I've been making a few videos on my ten year old laptop, an Acer 5349-2635. I bought this computer new in 2012 a rock bottom laptop at $279 through Walmart. It was built like a tank and had a big screen, and modest performance under Windows 7.
After purchase I immediately re-partitioned the drive, keeping Win 7 on a reduced size first partition, and Puppy Linux on the rest of the drive. Puppy Linux runs many times faster than Win7, and performance was very fine, despite being a low end laptop. I could dual boot into Win7 on rare occasions when I needed some oddball non-WINE compatible software to run, but by and large it was a dedicated Linux machine.
But after 8 years the old lappy was not quite keeping up with the needs for video editing in larger and larger formats. So I upped the RAM to 8 gigs and replaced the old 1.6 gHz Intel Celeron B815 processor with a used 2.4 gHz Intel I5-2450M processor from Ebay. That gave a definite boost in performance, for very little money.

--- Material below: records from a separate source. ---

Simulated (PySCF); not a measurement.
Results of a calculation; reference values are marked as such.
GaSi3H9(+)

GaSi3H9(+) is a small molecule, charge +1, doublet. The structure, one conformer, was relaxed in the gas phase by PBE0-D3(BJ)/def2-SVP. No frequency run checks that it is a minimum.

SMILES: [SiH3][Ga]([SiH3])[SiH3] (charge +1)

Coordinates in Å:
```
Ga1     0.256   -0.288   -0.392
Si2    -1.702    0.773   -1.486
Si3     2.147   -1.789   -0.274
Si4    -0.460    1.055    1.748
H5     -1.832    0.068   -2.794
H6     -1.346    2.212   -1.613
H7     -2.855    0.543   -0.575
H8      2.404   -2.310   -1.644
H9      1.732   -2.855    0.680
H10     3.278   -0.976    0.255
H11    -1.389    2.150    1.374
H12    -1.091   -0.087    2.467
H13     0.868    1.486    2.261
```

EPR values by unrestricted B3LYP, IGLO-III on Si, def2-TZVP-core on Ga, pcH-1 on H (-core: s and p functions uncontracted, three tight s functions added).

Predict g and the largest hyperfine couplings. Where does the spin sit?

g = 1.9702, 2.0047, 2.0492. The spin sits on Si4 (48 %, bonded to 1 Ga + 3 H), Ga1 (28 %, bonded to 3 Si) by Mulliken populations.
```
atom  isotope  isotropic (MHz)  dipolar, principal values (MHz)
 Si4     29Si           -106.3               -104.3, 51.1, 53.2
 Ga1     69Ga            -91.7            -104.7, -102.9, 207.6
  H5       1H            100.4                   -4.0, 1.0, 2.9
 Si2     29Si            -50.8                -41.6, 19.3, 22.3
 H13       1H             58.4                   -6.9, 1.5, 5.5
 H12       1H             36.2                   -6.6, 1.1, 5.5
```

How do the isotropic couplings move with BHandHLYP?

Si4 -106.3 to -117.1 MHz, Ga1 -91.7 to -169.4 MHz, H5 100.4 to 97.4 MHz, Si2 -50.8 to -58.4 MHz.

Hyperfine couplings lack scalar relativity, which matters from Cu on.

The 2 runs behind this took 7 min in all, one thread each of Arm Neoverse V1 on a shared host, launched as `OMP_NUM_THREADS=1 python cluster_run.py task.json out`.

But again 2 years since, the need for speed in ever increasing video editing requirements has had me thinking about a newer laptop. Unfortunately, a good enough upgrade to make much difference is just way too expensive for our household budget.
For every other daily computing purpose my present laptop provides all the performance I need. But video editing requires simultaneous rendering of several streams of video and audio to the monitor screen on the fly, including transitions, while making cuts and edits. It's severely demanding -- even more demanding than the final video rendering which can be done a leisure overnight, if long and complicated.
Editing on the fly is the big problem. If there is any jittering of the image in monitor playback, you don't know if it's in the actual video (which you'd have to fix), or if it's just processing skips because graphics processor isn't fast enough. So you need raw computational speed to keep up, during the editing process.
I started thinking about the possibility of fixing up an ancient Dell ATX desktop box, with a new motherboard and proc for running a video editor, as a headless server, while retaining the laptop, and using it as a remote desktop client for that server via wireless connection. If so, I could keep my old perfectly adequate laptop for everything, and while doing video editing, just hit on the server box, which would have advanced processing aboard. I happened to also have sitting in a closet, a not-so-old gamer NVIDIA graphics card on hand, NIB. So that clinched the deal.
Whether or not I could get a remote desktop app to connect the two fast enough for editing (and still run in Linux) was unknown, but I decided to try.